Although not shown in any of the pictures, the barrel does show a few pits.


The test results measured that there was 1.1 pounds more recoil energy with the lightweight pistol (as compared to the standard pistol), but that this did not hinder the usability of the pistol.

"L 1" went through most of the trials but suffered problems with angular feed which was the result of poor magazine support. Towards the end rather than fix the problem, "L 1" was replaced with "L 2".


Consider the appearance of the pistol. This is how it looked after it was dumped in the mud, in sand, and all other types of punishment. And it worked after each event.



Summary of the six pistols:

Some think that the lightweight test pistols are common. I guess that this is due to the fact that some pistols were made up from left over spare parts after the conclusion of the trials.

However, there were only six (6) of these Lightweights manufactured. Only six (6).

Two stayed in Canada. Two were sent to the United States. Two were sent to Great Britain.

The two that went to Great Britain, presently reside in the MoD Pattern Room at Nottingham.
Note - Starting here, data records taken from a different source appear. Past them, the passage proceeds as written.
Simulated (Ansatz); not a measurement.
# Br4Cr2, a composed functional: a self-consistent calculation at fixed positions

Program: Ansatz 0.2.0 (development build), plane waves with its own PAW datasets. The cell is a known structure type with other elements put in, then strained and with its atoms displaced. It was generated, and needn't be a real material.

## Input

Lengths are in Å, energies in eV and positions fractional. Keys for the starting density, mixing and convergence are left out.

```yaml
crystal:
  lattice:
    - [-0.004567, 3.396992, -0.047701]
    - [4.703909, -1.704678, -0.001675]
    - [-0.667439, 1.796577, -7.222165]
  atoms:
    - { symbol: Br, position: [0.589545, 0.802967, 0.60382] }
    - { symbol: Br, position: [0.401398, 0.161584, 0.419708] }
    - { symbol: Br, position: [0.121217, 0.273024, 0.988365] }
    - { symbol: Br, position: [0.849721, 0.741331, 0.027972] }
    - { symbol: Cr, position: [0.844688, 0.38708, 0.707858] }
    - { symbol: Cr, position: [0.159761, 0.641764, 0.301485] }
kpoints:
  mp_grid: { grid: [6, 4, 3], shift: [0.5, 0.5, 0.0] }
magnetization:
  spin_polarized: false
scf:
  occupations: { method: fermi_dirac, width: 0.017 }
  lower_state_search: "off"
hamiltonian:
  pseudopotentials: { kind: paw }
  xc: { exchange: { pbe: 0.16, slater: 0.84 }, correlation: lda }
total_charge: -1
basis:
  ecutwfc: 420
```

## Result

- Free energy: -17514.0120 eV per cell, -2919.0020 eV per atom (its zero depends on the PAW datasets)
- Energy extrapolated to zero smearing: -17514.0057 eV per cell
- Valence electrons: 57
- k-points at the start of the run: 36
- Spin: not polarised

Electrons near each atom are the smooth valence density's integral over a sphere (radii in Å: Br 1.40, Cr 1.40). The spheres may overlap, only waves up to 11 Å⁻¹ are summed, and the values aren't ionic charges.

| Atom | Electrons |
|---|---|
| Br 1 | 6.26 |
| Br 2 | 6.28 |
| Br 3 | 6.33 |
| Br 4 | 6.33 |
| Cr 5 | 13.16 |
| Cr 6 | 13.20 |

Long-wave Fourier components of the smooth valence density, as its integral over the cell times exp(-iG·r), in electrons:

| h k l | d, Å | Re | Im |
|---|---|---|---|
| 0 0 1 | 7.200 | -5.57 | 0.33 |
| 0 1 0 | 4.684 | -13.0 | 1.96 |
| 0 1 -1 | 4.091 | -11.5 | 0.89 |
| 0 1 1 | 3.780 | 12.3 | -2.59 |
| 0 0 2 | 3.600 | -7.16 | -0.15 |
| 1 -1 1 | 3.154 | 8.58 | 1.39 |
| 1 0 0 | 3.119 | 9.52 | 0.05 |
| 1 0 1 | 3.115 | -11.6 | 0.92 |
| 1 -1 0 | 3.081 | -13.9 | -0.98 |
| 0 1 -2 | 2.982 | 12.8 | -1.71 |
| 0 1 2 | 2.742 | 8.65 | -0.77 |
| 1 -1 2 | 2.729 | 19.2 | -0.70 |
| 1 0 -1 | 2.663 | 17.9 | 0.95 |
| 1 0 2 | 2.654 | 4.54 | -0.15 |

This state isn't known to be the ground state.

Of the two that went to the United States, one is in the Springfield Armory Museum. The location of the other is not known. (Its serial number is 8T2326 and what a find it would be.)

Of the two that stayed in Canada, "L 2" is in a private collection in Canada. The other namely: "L 1" is in a private collection in the United States.



The data above came from Clive Law's book "Inglis Diamond", a well researched and detailed book. This pistol came from my collection.